$\newcommand\R{\mathbb R}$For any $(x_1,\dots,x_n)\in\R^n$,
$$P(x):=\prod _{i=1}^{n}(x-x_{i})=\sum _{k=0}^{n}(-1)^{k}e_k(x_1,\dots,x_n)x^{n-k},$$
where the $e_k$'s are the elementary symmetric polynomials in $x_1,\dots,x_n$. Therefore and because "the roots of a polynomial are determined by its coefficients", there is a function $g\colon\R^m\to[\R]^n$ such that
$$[x_1,\dots,x_n]=g(e_0(x_1,\dots,x_n),\dots,e_n(x_1,\dots,x_n))$$
for all $(x_1,\dots,x_n)\in\R^n$, where $m:=n+1$,
$$[x_1,\dots,x_n]:=\{(x_{\pi(1)},\dots,x_{\pi(n)})\colon\pi\in S_n\},$$
$$[\R^n]:=\{[x_1,\dots,x_n]\colon(x_1,\dots,x_n)\in\R^n\},$$
and $S_n$ is the set of all permutations of the set $\{1,\dots,n\}$.
On the other hand, if a function $f\colon\R^n\to\R$ is symmetric, then there clearly exists a function $u\colon[\R^n]\to\R$ such that $$f(x_1,\dots,x_n)=u([x_1,\dots,x_n])$$ for all $(x_1,\dots,x_n)\in\R^n$.

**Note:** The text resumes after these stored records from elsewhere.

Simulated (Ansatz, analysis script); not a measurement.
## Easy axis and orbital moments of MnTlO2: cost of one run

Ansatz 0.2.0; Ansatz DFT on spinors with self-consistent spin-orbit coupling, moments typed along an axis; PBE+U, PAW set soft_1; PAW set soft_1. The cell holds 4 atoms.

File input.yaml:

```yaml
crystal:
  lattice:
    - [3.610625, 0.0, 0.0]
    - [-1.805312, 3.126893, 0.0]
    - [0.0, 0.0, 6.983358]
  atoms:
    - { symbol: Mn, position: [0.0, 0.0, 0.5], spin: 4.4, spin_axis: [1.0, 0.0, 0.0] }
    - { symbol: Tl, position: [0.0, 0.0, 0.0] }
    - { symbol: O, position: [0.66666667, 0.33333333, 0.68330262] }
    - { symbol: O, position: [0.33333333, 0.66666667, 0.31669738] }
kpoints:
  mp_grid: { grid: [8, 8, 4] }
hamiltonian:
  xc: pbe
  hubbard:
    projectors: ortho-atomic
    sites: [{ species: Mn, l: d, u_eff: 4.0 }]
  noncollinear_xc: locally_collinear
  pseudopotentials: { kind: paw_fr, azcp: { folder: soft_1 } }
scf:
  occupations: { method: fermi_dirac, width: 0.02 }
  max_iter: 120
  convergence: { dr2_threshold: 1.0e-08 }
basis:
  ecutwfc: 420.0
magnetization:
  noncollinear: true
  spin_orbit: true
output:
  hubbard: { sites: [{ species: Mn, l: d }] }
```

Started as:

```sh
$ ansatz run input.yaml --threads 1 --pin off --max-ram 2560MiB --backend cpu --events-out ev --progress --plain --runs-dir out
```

Thus, $$f(x_1,\dots,x_n)=h(e_0(x_1,\dots,x_n),\dots,e_n(x_1,\dots,x_n))$$ for all $(x_1,\dots,x_n)\in\R^n$, where $h:=u\circ g$. This answers your Question 1. $\quad\Box$
As an illustration of the previous consideration, here is the identity $$x\sin y+y\sin x \\ =\Big(-\frac{p(x,y)}2+\sqrt{\frac{p(x,y)^2}4-q(x,y)}\Big) \\ \times\sin\Big(-\frac{p(x,y)}2-\sqrt{\frac{p(x,y)^2}4-q(x,y)}\Big) \\ +\Big(-\frac{p(x,y)}2-\sqrt{\frac{p(x,y)^2}4-q(x,y)}\Big) \\ \times\sin\Big(-\frac{p(x,y)}2+\sqrt{\frac{p(x,y)^2}4-q(x,y)}\Big) \\ $$ for all $(x,y)\in\R^2$, where $p(x,y):=x+y$ and $q(x,y):=xy$ are elementary symmetric polynomials in $x,y$.